We take a deep look into the combat system in Capcom’s latest Monster Hunter title.
It’s important to note that when coming in to Monster Hunter Stories, you should not take the in-game systems lightly. Despite being a game aimed toward a younger and less hardcore audience, Capcom’s latest foray into this transmedia property offers a more complex experience than would be expected. After spending around ten hours with the final retail build of the game, I can honestly say that this unique take on the world of Monster Hunter is not only fun and interesting, but also intricate in more ways than I thought possible.
First and foremost, you are able to have up to five monsters, or monsties (Otomon in Japanese), in your party at a time and are able to swap them in combat. You are also able to use special abilities of the monsties throughout the overworld. With that said, having a balanced team of monsties with different abilities can be extremely helpful when exploring. For example, having a monster with jump will give you the ability to jump from specific “jump points” throughout the world that can either get you to areas that progress the story or get you to some rare items. Swimming works the same way - as long as there is a sloped access point to water, you are able to swim and locate things. There was even a monster that sent out what amounts to a radar-like signal that reveals all of the items nearby on the touch screen map. It’s really cool and makes you want to have a good variety of monsters on your team at all times. There are a total of 109 different monsties to find, and you have room for 200 of them in your monster stable.
In case you missed my impressions from the past two Tokyo Game Shows (TGS 2015, TGS 2016), combat is intricate and yet easy enough to grasp. Rather than the active gameplay the Monster Hunter games are known for, Stories is a turn based RPG that has players going through menus laid out nicely on the touch screen. Your team consists of the player character and one monstie at a time as you face off against up to three other enemy monsters. Typical RPG-like actions are selectable on the touch screen such as standard attacks, items, skills, monstie swapping, running away, or monstie skills. Monstie attacks and skills are automatically chosen if you don’t do it yourself. Again, with Stories being turn based, you are free to go as slowly or quickly as you like.

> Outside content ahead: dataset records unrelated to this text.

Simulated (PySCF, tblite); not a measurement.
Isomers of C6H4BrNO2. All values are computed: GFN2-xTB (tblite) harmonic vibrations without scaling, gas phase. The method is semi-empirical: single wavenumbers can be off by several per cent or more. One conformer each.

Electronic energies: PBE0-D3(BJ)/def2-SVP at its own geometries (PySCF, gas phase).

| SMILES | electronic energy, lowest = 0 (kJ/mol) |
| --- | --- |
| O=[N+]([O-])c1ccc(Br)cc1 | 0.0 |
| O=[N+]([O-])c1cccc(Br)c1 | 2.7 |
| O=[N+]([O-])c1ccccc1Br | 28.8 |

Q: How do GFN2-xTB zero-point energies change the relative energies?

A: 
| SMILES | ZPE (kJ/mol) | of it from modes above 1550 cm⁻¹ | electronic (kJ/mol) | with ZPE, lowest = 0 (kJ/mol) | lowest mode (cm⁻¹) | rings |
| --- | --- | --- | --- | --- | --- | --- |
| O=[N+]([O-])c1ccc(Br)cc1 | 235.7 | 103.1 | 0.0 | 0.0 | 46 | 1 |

As for standard attacks, Stories uses a rock-paper-scissors mechanic. After choosing the standard attack, you are given the choice to either use a speed, power, or technique based attack. If you win the engagement, you will take minimal damage and deal out more to your opponent and vice versa. It should be noted that while ever present, this element of combat only comes into play as long as the monster you are facing and your character or monstie are focused on each other. Basically, if the monster I’m fighting is focusing on my monstie and my in game avatar attacks it, the enemy will take damage but my avatar will be fine. If both you and your monstie choose the same kind of attack and win against an opposing monster, you’ll do a special combination attack that deals out a significant amount of damage.
While the rock-paper-scissors element of combat plays a large role, there are times when you can use attacks or moves that don’t use power, speed or technique. This is mainly when using items or status effect skills. At the same time, attack based skills will have one of the attack types attached to them. Depending on your choice, you can take minimal damage from a pretty fierce attack or find yourself knocking on deaths door rather quickly. Speaking of death, Stories is pretty generous in that department. Players start out with three “Life Points” indicated by three hearts on the bottom of the upper screen. Any time that either your character or monstie loses all of their HP, you lose a life point. If you lose all three of them, you’ll exit the battle and be placed on the map a short distance from where you were. I’ve come close to losing all three life points in my time with that game but have never gotten completely wiped out.
Although players are able to ride their monsties freely in the overworld, the ability to ride your monstie in battle is based entirely on a gauge in the center of the touch screen called the “Kinship Gauge.” Filling up the gauge is a matter of working together with your monstie during the battle. For example, healing it or doing the combination attacks mentioned above will fill up the gauge. Once full, players can press the Y button to mount their monstie. From there, continuing to successfully pull off a power, speed or technique attack increases the kinship level on the gauge. The higher the kinship level (I believe it goes to level three or four), the more damage can be dealt with a special attack. Of course, as with the standard attacks, this has a high level of risk and reward. While you may get the chance to have a super powerful attack to pounce on the enemy, there is also the chance that the monster can knock you off of your mount, completely nullifying your chance of doing the special attack. This kind of decision making isn't something that comes into play while fighting lower level monsters, but rather boss monsters or more powerful on field foes.
It’s fairly obvious that the combat here in Monster Hunter Stories is quite different from anything you’ve experienced in other mainline Monster Hunter games. At the same time, the level of complexity that is found in the mainline series still carries over into this new take on the world. It’s very fresh, and while complicated, not overly difficult to get the hang of after spending even just a little bit of time with it.